The European Union Financial Transaction Tax (EU FTT) is back on the agenda. While only 11 EU member states will now apply the EU FTT, the effect is likely to be felt more widely.
The Directive on the EU FTT that was originally proposed in September 2011 would have covered all 27 EU member states. Following opposition from several member states, a group of 11 – Austria, Belgium, Estonia, France, Germany, Greece, Italy, Portugal, Slovakia, Slovenia and Spain (together, the FTT Zone) – have pressed on under the little-used “enhanced cooperation” procedure, whereby some EU member states can adopt a Directive that does not apply to the other member states.

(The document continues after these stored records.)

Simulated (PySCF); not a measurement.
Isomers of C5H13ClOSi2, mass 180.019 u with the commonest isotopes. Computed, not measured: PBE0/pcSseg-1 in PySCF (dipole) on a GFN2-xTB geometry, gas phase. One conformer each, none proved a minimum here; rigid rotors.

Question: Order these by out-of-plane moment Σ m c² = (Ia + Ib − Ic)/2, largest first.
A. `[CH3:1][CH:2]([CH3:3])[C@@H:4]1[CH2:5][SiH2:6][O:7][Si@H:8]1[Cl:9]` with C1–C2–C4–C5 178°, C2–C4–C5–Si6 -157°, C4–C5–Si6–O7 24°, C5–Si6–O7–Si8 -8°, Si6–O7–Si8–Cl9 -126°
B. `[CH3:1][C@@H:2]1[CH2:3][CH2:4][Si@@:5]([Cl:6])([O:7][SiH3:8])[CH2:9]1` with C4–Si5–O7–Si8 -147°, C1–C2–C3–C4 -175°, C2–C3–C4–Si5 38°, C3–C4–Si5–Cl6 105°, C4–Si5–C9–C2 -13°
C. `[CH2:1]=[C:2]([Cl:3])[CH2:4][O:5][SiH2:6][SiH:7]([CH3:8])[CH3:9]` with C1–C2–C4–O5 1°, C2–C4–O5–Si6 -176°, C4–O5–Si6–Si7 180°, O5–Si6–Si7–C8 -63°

The European Commission published a revised draft Directive on 14 February 2013 to implement the EU FTT in the FTT Zone. The draft Directive will require unanimous agreement between the FTT Zone states. If agreement is obtained, the EU FTT is proposed to come into force on 1 January 2014.
Subject to the inclusion of the “issuance principle” (see below), the main proposals in the revised Directive broadly track the framework of the September 2011 draft. In summary, the framework is as follows:
- To charge the EU FTT on transactions in a wide variety of financial instruments, structured securitisation products and derivatives. Primary securities issuances, loans and spot currency transactions are not intended to be included;
- To provide for an FTT Zone state to impose the EU FTT charge on, potentially, each financial institution which is party to such a transaction and which comes within the “residence principle”. “Financial institution” is defined very widely, and may include pension funds and other collective investment schemes. Broadly, the charge under the residence principle applies where:
- The financial institution is established or resident in, or acting through a branch in, the FTT Zone state,
- The financial institution is acting under a regulatory authorisation from the FTT Zone state (including through a regulatory passport into that FTT Zone state), or
- A financial institution which is otherwise outside the scope of the charge enters into a transaction with a financial institution that is within the charge, or enters into a transaction with a non-financial institution party that is itself in an FTT Zone state;
- Where the EU FTT applies, the relevant financial institutions are primarily liable. However, each party to the transaction – including persons other than financial institutions – is jointly and severally liable if the EU FTT is not paid on time. While there is an exemption from the primary charge for central counterparties, conducting a transaction on an exchange in the FTT Zone may itself cause the charge to apply to other parties; and
- To set a minimum rate of 0.1% of transaction value, or 0.01% of the notional amount in the case of derivatives. Each FTT Zone state is free to set its own rate at or above the minimum.
Issuance Principle and Other Changes
The scope of the EU FTT has been significantly extended, compared with the September 2011 proposals, to include the “issuance principle”. This is described as an anti-avoidance measure to address the incentive for financial institutions to relocate in order to avoid the EU FTT.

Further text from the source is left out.